The U.S. Agency for International Development (USAID) has announced support for a research in Morocco on the integration of solar energy microgrid into ‘smart buildings’ in partnership with National Instruments.
The Moroccan solar energy research is among the 49 final projects selected by the USAID Global Development Lab from over 650 worldwide scientific proposals.
The selected research projects will be funded through the Partnerships for Enhanced Engagement in Research (PEER.) The solar microgrid system is designed to operate in two modes; Grid-Interactive and Islanded mode. In grid-interactive mode the battery system operates in parallel with the PV system.
The PV system operates normally as a typical grid-tied solar PV system. During peak sun hours of the day, the battery system is less active, but when the PV system is not utilizing the majority of the inverter capacity (i.e. at night) it is able to actively participate in fast response frequency regulation.
The control system is designed to always prioritize the use of the inverter capacity for the solar PV generation first, then the remainder is utilized for frequency regulation participation.
The system adjusts automatically from a grid-tied current source to an islanded voltage source in a few cycles. The PV system will continue to produce electricity as long as there is sufficient sunlight to generate and sufficient load or battery capacity to absorb it.
The integration of this technology in smart buildings is the goal of the research in Morocco supported by the USAID. According to the findings of experts, the energy consumption for buildings accounts for 40 pc of the energy used worldwide.
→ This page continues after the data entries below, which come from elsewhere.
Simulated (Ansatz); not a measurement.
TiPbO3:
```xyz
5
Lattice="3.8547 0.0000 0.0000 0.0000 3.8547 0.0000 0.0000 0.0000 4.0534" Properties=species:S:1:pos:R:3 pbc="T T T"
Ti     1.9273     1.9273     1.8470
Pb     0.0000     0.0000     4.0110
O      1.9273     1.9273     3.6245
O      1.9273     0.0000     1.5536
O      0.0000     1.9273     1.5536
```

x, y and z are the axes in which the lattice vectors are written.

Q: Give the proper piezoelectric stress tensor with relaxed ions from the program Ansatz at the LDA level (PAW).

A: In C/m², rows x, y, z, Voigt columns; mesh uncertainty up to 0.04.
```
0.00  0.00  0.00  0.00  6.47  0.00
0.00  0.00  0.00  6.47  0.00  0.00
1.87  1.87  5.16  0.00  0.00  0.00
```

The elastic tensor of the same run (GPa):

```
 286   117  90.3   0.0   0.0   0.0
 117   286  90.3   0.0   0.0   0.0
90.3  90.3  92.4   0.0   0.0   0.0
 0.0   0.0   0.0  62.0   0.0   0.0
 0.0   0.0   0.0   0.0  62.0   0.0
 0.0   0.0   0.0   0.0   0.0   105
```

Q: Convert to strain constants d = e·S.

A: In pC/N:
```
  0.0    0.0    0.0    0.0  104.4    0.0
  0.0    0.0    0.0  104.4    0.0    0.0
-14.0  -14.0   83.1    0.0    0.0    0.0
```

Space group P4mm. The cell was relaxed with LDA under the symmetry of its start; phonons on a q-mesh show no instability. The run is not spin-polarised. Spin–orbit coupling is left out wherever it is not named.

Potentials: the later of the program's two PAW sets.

It has become a widely-accepted fact that measures and changes in the building modus operandi can yield substantial energy savings minimizing the buildings’ carbon footprint.
Moreover, buildings in the near future should be able to produce the amount of energy they consume, i.e., become zero or nearly zero energy buildings (ZEBs). This is a mandatory requirement based on the fact that by 31 December 2020, all new buildings shall be nearly zero-energy consumption buildings. New buildings operated or owned by public authorities shall comply with the same criteria by 31 December 2018.
Integrating solar microgrids in smart buildings offers optimized energy efficiency. USAID says it is committed to support the development of renewable energies and low-emission economies around the world.